God Is The Subject & Main Character Of The Story
This morning I found myself overwhelmed at the significance of grace in the story of God & his relationship with creation. While reading scripture I find myself pondering, what makes the stories of the bible stand out as any different from any other sacred text? What has become revealing to me is the overwhelming truth that the biblical story is not about humanity & the freedom or bondages to personal rights we claim to. It is a grand story about God & the divine work of redemption he is orchestrating through his relationship with creation & humanity.

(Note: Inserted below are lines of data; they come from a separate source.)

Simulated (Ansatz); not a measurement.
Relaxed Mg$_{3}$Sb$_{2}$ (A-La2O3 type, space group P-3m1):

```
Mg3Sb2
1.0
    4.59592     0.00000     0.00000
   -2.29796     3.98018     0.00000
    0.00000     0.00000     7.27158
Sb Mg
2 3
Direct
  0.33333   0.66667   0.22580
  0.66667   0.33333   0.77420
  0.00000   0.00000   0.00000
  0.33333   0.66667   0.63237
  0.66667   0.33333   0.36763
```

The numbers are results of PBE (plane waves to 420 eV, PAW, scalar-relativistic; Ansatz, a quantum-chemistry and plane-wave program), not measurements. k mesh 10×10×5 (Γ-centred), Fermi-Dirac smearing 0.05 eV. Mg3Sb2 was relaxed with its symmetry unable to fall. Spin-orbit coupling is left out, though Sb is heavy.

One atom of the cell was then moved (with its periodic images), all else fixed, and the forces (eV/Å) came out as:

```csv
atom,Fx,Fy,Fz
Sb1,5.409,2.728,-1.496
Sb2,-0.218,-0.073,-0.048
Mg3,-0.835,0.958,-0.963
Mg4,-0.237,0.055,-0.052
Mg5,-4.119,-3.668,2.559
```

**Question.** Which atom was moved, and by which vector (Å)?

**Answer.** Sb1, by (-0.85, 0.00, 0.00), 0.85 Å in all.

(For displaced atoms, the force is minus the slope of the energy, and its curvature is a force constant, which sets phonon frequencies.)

Often, I think we can become lost in the focuses of our own mission & agenda; thinking we are to save the world, environment, church, government, or nation. You really could insert any ideological pursuit; including yourself. But, when we recognize that no real amount of singular effort, from yourself or any other, can truly make an eternal change to our world. The real change maker, the one person who can speak into this world & forever change it, is God.
When we realize that the biblical story is not about us & that it is about God & his relational purposes with creation & humanity, we can begin to ask the real questions of who he is & explore our authentic connections we have with him.
I recently read a tweet that was quoting Gerald May. It said, "To be a contemplative is NOT to be a special kind of person...it is simply trying to face life in a truly undefended and open-eyed way." While the dangers of heresy can keep us in the fear of others judging us hypocritically, asking the deeper questions of our soul that bring healthy transformation, wholistic human renewal, & authentic revelations to God’s true identity in our life must override our social acceptances & centralize our purposes in being. God is not just the subject of the biblical story; he is the subject of OUR story.
It Is A Work Of Art
A few years ago, I wrote a post as an ‘Experimental Narrative To Ephesians 4’. It depicted the text as a work of art, a masterpiece that became something more than just the canvas it was painted on. I finished the post saying:
The bible is a collection of truly amazing stories; a masterpiece in itself. But the grand story of God’s relationship with his creation & love for humanity is still being told today. The work of redemption & restoration is still not yet finished. As Paul wrote to his young friend Timothy, “All scripture is God breathed…”, it is exhaled, organic, & cast out over all creation to bring newness to life & creative experiences that find infinite avenues to expression.
So why not join the palette?! Why not begin reading the bible in a new light; one that dwells in the story, sees through the beauty of contexts & culture, & embraces the real living artist behind it all. Become part of the masterpiece as God paints his story through the brushstrokes & paint colours of your life!